Verses 14, 15.—“Notwithstanding, ye have done well,” etc. He does not undervalue the love and care of fellow-believers even though his faith in God is unwavering. In one way he was independent of all, because he was dependent on God, yet God uses His people who are in fellowship with Him to carry out His purposes, and the Apostle says—“Ye have done well” It reminds us of that beautiful word of the Lord concerning the woman—“She hath done what she could” (Mark 14:8). “The beginning of the Gospel,” refers to the time when it first was preached among the Gentiles. These were times of persecution. We are as near to the end as Paul was to the beginning. Then it was surrounded by open ungodliness and opposition, now with empty profession, varnished ungodliness, and secret hatred to God and His truth. How this should cause God’s people to be on their guard, and not be misled by outward appearances which so often deceive.

Verses 16-18.—“I desire fruit that may abound to your account,” etc. He looks at their gift in the light of the judgment seat. Do we reckon in this way when we give? If we withhold what we might and could give, it will diminish our reward in that day. All that is given with a single eye to His glory shall have its recompence then. But what is done to be seen of men will have none (Matt. 4:4, 5).

“Having received of Epaphroditus the things which were sent from you, an odour of a sweet smell, a sacrifice well-pleasing unto God.” The allusion is to the burnt-offering which went up from the altar as a sweet savour unto Jehovah (Lev. 1:9). Then we read in Eph. 5:1 — “Christ also hath loved us and hath given Himself for us, an offering and a sacrifice to God for a sweet smelling savour.” The same word is used of the little offering of the Philippians, and of the infinite sacrifice of Christ. The one ascended up to heaven perfumed with the fragrance of the other. We do not know of what it consisted, but whatever it was, God accepted it as a sweet savour offering. It had evidently cost them something, and it was sent to Paul constrained by the love of Christ, hence its value in the estimation of God. If our gifts and offerings cost us nothing, they are worth nothing in God’s sight. If we only give out of our abundance, and what we can easily spare, whether of money, time, etc., it is of little account in the reckoning of heaven, but when we give what we can ill spare, and when we feel the shoe pinches as we do it, that alone is a sacrifice. And when it is given to God from a pure motive, it goes up to Him as a sweet savour perfumed by the sacrifice of Christ. It is as it were a reminder to Him of that one great and costly sacrifice which Christ offered when He gave Himself. Thus we see how close we may follow in His steps, and how God delights to receive from His people that which they offer in His peerless Name.

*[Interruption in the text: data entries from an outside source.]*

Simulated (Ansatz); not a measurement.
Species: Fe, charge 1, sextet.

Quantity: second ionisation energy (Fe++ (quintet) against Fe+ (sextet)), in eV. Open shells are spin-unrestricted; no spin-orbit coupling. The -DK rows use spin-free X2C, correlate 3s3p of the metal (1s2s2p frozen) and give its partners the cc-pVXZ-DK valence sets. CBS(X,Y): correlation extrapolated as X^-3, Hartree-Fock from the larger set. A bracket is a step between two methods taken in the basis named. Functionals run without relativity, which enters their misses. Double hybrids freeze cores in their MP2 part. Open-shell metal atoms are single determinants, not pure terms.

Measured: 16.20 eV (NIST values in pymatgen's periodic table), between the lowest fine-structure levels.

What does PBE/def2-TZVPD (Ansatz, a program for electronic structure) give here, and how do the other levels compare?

Verse 19.—“But my God shall supply all your need according to His riches in glory by Christ Jesus.” What a promise. The very arrangement of the words is precious. Our need and His riches are strung together, looped as if by two bands. Then see the beginning and end of the verse—“My God”—“Christ Jesus.” Just think of that word—“My God.” Paul was in prison, yet he knew God as his God. The very trials he was passing through made him prove, and enjoy God in a way he could not have otherwise done. He was not a novice in the knowledge of God. He knew Him well, and had known Him long. “Peace with God” he had known for long: “the peace of God” was also his portion, and he knew the presence of “the God of peace” as consciously with Kim. From that height of enjoyment of God he says to others—“My God.” There is a personality about it too, as if He would have each one of His people thus appropriate Him. He loves to be so used. To give is His delight. The sun in the heavens is ever pouring out its fulness of warmth and light, and yet it is not exhausted. So God is ever giving: it is His very nature to give. He says “It is more blessed to give than to receive,” and He takes the more blessed peace as a bountiful giver. “Shall supply all your need.” He does not say all your known need, for we do not know half of our need. Nor does He say all that you want, for we often desire things that are not good for us, and He withholds them from us! but “all your need” as He knows it and sees it.

“According to His riches in glory,” He looks at our need, but supplies it according to His riches. If you have a little need, He will put a great deal in. It seems to say—If you need six pounds, He will give you twenty. He gives in superabounding measure, and always in the very nick of time. “His riches in glory.” That is according to what He is, not according to what we need or deserve. By way of contrast to God’s way of giving, we read that when Paul and his companions left the island of Melita, the natives showed them kindness, and when they departed they loaded them with “such things are were necessary” or “as they needed “(Acts 28:10). They acted humanely and kindly, according to man’s way, but when God opens out His storehouse, He does it “according to His riches in glory.” Another thing He will do is to strengthen us “according to the riches of His glory.” Paul prays in Eph. 3:14-16— “That He would grant you according to the riches of His glory, to be strengthened with might by His Spirit in the inner man.” Glory and power are constantly conjoined in Scripture, and that He is able to do it verse 20 fully shows. “By Christ Jesus.” It is in Him and through Him that all God’s riches descend to us, and He gives in no other way. All God’s blessings come through Him, temporal and spiritual But for Christ, we would have been with the man who cried, “Send Lazarus that he may dip the tip of his finger in water and cool my tongue, for I am tormented” (Luke 16:24). Do you like to be indebted to God for everything? Do you enjoy all that you possess as coming to you “by Christ Jesus.” “Christ Jesus,” means Christ in resurrection. He not only earned it all for you by His death, but in resurrection He lives as the great Administrator. The tiniest gift or mercy comes direct from that Christ in glory, God’s agent, in whom all His fulness dwells for the filling of His wilderness people. Notice then the four chief points in this beautiful verse— three pronouns and one preposition: “My God”— “your need”—“His riches”—“by Christ Jesus.”

“Why should I ever careful be,
Since such a God is mine;
He watches o’er me night and day,
And tells me ‘Mine is thine.’”

Verses 21-23.—“Salute everysaint in Christ Jesus.” All are dear to Him, and should be to us. It is Christ-like to care for, and to be interested in one another, to pray for and help our fellow-saints who are one with us in Christ, and with whom we are to spend a long eternity. This epistle is a needed balance to Ephesians, where the saints are seen “in Christ Jesus”: here Christ is seen in His saints. “Let this mind be in you which was also in Christ Jesus.” “He which hath begun a good work in you will perform it until the day of Jesus Christ.” This beautiful Epistle is like a bracing sea-breeze to the people of God, full of strength and encouragement, bracing us up to go onward in the fight and forward in the race, ever victorious and always triumphant through Christ Jesus.